I will bring over code from “Discriminant Analysis Setup” for this below part:
This code is for setting up simulated population(s) for comparing real data collected by E.M. Phillips for their dissertation. Specifically this simulation is for creating data for a linear discriminant analysis. Dechaume-Moncharmont (et al. 2011) showed different LDA analyses methods and determined larger sample sizes using the jackknifing (ie leave-one-out) method. I began with 5 individuals of each sex for comparison, with different, increasing variances at each sample size (0.5, 0.75, 1, 1.25, 1.5, 1.75, 2). Tables were created from these outputs with a set.seed(18).
library(squidSim)
library(lme4)
library(ggplot2)
library(MASS)
library(rstatix)
library(readxl)
Adding intercept and variance data using estimates from real dataset:
adultdf <- read_excel("adults_thesis.xlsx", sheet = 'comp')
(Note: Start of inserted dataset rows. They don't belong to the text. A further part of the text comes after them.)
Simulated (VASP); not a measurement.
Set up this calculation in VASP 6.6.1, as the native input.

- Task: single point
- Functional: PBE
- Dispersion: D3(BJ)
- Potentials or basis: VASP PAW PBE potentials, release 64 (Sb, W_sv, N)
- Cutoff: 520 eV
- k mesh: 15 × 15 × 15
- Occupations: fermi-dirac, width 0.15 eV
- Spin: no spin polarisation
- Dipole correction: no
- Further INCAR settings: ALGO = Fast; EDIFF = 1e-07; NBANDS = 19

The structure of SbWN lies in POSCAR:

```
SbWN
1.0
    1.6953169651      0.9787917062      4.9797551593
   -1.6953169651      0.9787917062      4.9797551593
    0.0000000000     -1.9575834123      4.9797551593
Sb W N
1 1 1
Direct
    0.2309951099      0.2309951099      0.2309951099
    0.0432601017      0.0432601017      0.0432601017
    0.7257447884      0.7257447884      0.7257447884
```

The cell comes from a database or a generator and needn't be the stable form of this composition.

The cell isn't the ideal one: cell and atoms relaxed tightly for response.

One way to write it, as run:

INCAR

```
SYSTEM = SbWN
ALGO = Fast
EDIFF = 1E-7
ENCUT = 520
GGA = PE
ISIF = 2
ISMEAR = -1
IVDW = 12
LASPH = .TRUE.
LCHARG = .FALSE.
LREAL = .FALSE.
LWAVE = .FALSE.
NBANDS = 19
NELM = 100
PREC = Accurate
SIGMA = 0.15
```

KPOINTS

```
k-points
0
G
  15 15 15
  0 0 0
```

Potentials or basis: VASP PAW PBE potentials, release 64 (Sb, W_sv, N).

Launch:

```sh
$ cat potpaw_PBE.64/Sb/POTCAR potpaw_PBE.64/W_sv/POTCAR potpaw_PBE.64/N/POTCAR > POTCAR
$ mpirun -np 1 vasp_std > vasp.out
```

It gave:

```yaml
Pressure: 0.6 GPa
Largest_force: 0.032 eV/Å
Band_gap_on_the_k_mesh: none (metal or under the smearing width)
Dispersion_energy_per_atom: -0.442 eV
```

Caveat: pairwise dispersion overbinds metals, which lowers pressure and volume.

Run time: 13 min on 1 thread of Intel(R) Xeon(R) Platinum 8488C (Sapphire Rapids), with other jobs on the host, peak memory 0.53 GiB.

adultdf <- as.data.frame(adultdf)
adults <- adultdf %>%
filter(age == 'adult') %>%
filter(!is.na(hallux))
mean(adults$hallux) #intercept to be used in simulations
## [1] 20.09231
fem <- adults %>%
filter(sex1 == 'female')
male <- adults %>%
filter(sex1 == 'male')
mean(fem$hallux) - mean(male$hallux) #used for beta for the average hallux difference between adults.
## [1] 1.780952
var(adults$hallux) #variance to be used in the data simulations
## [1] 1.820721
Intercept is from Phillips (2022) Master’s thesis data. For this example, I am using estimates of adults (sample size: females = 37; males = 30) for hallux. Reference group is ‘female’ based on alphabetical and order in data. Intercept is roughly the median between the average male’s and female’s hallux measurements (20mm). Beta of -1.78mm states the females’ hallux is on average 1.78mm larger than the males’. It is negative because the female is the reference group.
bnow.cv <- make_structure(structure="sex(2)",
repeat_obs=5,
level_names=list(sex=c("female","male"))) #creates simulated data structure
pop.cv <- simulate_population(
data_structure = bnow.cv,
parameters = list(
intercept= 20,
sex=list(
fixed=TRUE,
beta=c(0,-1.78)
),
residual = list(
vcov = 1.82
)
)
)
#simulates data based on parameters put in to the simulation
data.cv <- get_population_data(pop.cv)
Because this is simulated data, there should not be outliers, and it should be normally distributed. I should be in the habit of checking all these things for the observed dataset.
For this simulation, I will not have covariance because I am only using one predictor (hallux).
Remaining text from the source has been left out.